Alitalia yesterday announced agreement had been reached on a mould-breaking rescue plan that paves the way for a cost-cutting programme and up to pounds 1.3bn in fresh capital to save the loss-making national airline.

The deal was immediately attacked by British Airways, whose spokeswoman said: ``Our position is well documented. We remain opposed to state aid but the Alitalia deal is not yet signed and sealed.''

Under the deal hammered out with the unions, at least 20 per cent of the group's shares would be reserved for staff after its recapitalisation, while three seats on the board would be set aside for share-holding employees and one for a union representative.

The company said the number of shares assigned to each group of employees under the deal would be determined by their "contribution, in terms of reduction of labour costs".

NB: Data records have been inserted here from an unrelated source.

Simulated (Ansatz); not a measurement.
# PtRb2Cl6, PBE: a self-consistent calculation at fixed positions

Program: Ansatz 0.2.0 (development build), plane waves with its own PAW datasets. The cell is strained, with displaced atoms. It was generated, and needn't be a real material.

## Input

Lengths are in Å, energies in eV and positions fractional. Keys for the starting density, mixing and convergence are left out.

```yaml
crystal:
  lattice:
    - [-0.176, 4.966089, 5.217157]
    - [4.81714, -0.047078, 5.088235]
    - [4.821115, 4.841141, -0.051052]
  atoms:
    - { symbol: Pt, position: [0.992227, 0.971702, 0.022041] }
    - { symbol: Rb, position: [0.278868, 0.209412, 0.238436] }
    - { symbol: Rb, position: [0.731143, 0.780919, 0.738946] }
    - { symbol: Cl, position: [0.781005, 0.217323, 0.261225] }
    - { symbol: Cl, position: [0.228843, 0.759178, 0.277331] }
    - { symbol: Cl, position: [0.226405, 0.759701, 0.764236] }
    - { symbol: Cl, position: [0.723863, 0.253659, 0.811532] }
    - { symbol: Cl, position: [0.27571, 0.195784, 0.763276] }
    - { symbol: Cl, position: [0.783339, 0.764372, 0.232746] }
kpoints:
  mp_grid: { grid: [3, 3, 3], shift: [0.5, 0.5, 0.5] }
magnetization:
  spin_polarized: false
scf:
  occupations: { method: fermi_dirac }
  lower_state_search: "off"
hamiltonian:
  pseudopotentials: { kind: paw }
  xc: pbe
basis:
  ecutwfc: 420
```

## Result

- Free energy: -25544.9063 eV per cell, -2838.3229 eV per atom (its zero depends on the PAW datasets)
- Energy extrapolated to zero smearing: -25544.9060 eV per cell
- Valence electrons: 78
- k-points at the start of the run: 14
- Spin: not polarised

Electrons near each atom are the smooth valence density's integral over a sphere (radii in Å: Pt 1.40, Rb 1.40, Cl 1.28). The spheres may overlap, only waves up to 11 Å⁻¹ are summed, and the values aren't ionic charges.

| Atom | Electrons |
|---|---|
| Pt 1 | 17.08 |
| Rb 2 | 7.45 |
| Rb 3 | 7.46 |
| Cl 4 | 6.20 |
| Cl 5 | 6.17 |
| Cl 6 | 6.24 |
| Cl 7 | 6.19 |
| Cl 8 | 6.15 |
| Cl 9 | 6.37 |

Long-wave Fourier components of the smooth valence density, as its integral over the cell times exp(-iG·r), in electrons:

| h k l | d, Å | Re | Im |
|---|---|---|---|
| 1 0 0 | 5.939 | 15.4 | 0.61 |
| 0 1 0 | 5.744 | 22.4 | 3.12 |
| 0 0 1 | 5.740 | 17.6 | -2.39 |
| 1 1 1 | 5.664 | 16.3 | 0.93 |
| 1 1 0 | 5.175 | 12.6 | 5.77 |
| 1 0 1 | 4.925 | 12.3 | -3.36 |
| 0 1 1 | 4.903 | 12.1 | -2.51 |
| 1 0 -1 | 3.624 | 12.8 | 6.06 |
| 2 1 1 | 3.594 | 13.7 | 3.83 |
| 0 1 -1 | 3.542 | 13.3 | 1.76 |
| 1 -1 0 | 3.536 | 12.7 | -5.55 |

Agreement with the unions had been seen as vital as two previous rescue plans in as many years have sunk without trace after running into opposition from workers.

The latest rescue plan was announced last month by Alitalia's new managing director, Domenico Cempella, and envisages staff cuts, reduced overheads, and a pounds 1.3bn capital increase. Its majority shareholder, the state holding company IRI, will pump half that cash into the airline, with the rest coming from financial markets.

This month IRI said it had put on hold a decision to inject funds until unions agree to the plan. Alitalia has remained confident its shareholders would approve its capital increase. Alitalia has said restructuring would involve dividing the airline in two, with one unit focusing on long-haul flights and the other medium- and short-haul operations.